Uhuru delays response to Sh3.3 billion secret foreign wealth leak


President Uhuru Kenyatta. FILE PHOTO | NMG

President Uhuru Kenyatta says he will soon respond in detail to revelations that his family has hidden a fortune in excess of $30 million (Sh3.3 billion) in overseas tax havens.

The Kenyattas are part of the global elite whose offshore financial dealings have been laid bare in a massive leak of documents to The International Consortium of Investigative Journalists (ICIJ).

Use of secretive trusts and foundations in low-tax jurisdictions is often seen as an effort to hide ill-gotten wealth or avoid paying taxes.

Some clients of the private wealth management firms may, however, only be seeking to protect genuine wealth from political risks in their home country.

“My attention has been drawn to comments surrounding the Pandora Papers. Whilst I will respond comprehensively on my return from my State Visit to the Americas,” Mr Kenyatta said in a statement.

“The Pandora Papers and subsequent follow-up audits will lift that veil of secrecy and darkness for those who cannot explain their assets or wealth.”

The brief statement implies that he will seek to explain the source of funds in the transactions captured in the leak.

The President, his mother, sisters and brother, have for decades used foundations and companies in tax havens, including Panama, to hold assets worth more than $30 million (Sh3.3 billion) according to the documents.

The records – from the Panamanian law firm Aleman, Cordero, Galindo & Lee (Alcogal) – show that the family owned at least seven such entities, two registered anonymously in Panama and five in the British Virgin Islands.

One BVI company owned a home in central London, according to the records, and two other companies held investment portfolios worth tens of millions of dollars. The Kenyattas’ offshore wealth, revealed in the ICIJ leaks for the first time, represents a small part of the family fortune that runs into tens of billions of shillings.

A large part of the family’s wealth is held in Kenya in the form of thousands of acres of land, properties and stakes in scores of companies, including Brookside Dairy, NCBA Group, Timsales Holdings, Mediamax Group and Heritage Hotels.

According to ICIJ, the family began to accumulate much of its offshore wealth while Mr Kenyatta was a rising political star.

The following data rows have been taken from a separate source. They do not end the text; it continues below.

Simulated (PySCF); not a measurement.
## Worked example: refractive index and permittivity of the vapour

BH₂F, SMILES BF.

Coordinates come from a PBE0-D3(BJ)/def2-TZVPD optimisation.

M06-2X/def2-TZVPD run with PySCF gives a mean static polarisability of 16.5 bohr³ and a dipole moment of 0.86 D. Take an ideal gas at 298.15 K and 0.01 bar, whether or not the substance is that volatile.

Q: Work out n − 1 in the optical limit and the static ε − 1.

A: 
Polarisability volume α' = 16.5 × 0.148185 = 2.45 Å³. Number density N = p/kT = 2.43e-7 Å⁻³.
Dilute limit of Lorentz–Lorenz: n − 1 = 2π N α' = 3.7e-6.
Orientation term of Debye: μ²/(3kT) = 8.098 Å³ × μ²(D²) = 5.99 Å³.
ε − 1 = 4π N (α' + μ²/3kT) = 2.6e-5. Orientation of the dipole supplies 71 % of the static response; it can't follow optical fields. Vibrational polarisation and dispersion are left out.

Two offshore companies were created during a period when Kenya was navigating transition from the regime of President Daniel arap Moi, Mr Kenyatta’s former political patron.

Under Kenyan law, the President must provide a list of financial interests to the Ministry of Finance each year.

Mr Kenyatta’s family did not respond to ICIJ requests for comment, including whether he declared any offshore interests or was required to do so.

The Pandora Papers are a collection of more than 11.9 million records from 14 law firms and other service providers based in the United Arab Emirates, the Seychelles, Panama, Singapore and other tax havens.

The investigation has revealed assets of 35 current or former world leaders, including the King of Jordan, the Prime Minister of the Czech Republic, and Mr Kenyatta’s fellow African leaders Ali Bongo Ondimba of Gabon and Denis Sassou-Nguesso of the Republic of Congo.

Swiss bank Union Bancaire Privée helped set up the Kenyattas’ offshore investments.

In July 2003, the bank’s lawyer Othmane Naïm asked Panama offshore specialists to help register a new foundation, to be known as the Varies Foundation. The foundation, like a trust, was designed to manage and shelter wealth for its beneficiaries.

“Draft bylaws, also from July 2003, name the foundation’s beneficiaries: Uhuru Kenyatta and his mother. Later, records show, Union Bancaire Privée helped manage a foundation for Uhuru’s brother, Muhoho.

Invoices from Alcogal in Panama to the bank show that the Swiss advisers referred to the Kenyattas with a code: ‘client 13173’,” say the papers.

As with trusts and foundations offered elsewhere, including Belize (also South Dakota and Nevada), Panama foundations can be designed to allow families to transfer wealth from one generation to another, tax-free.

Typically, an individual, or “founder,” transfers assets, such as a bank account or real estate, to the foundation, which becomes the assets’ legal owner.

Panamanian foundations are prized, like trusts, because those who create them, the true owners of the assets, are not required to register their names with the Panamanian government. That secret remains with their lawyers. Any breach of confidentiality laws carries a jail sentence of up to six months, the same sentence imposed in Panama for certain categories of child abuse.

The Pandora Papers reveal the Kenyattas also secretly owned offshore shell companies.

Muhoho Kenyatta owned three registered in the BVI, according to records: One had a bank account that held an investment portfolio worth $31.6 million (Sh3.4 billion) in 2016; another had unspecified investments at a bank in London.

From 1999 to 2004, Mama Ngina Kenyatta and her two daughters held shares in a BVI company, Milrun International Ltd. The sisters used the company to buy a London apartment in the Westminster neighbourhood, according to records.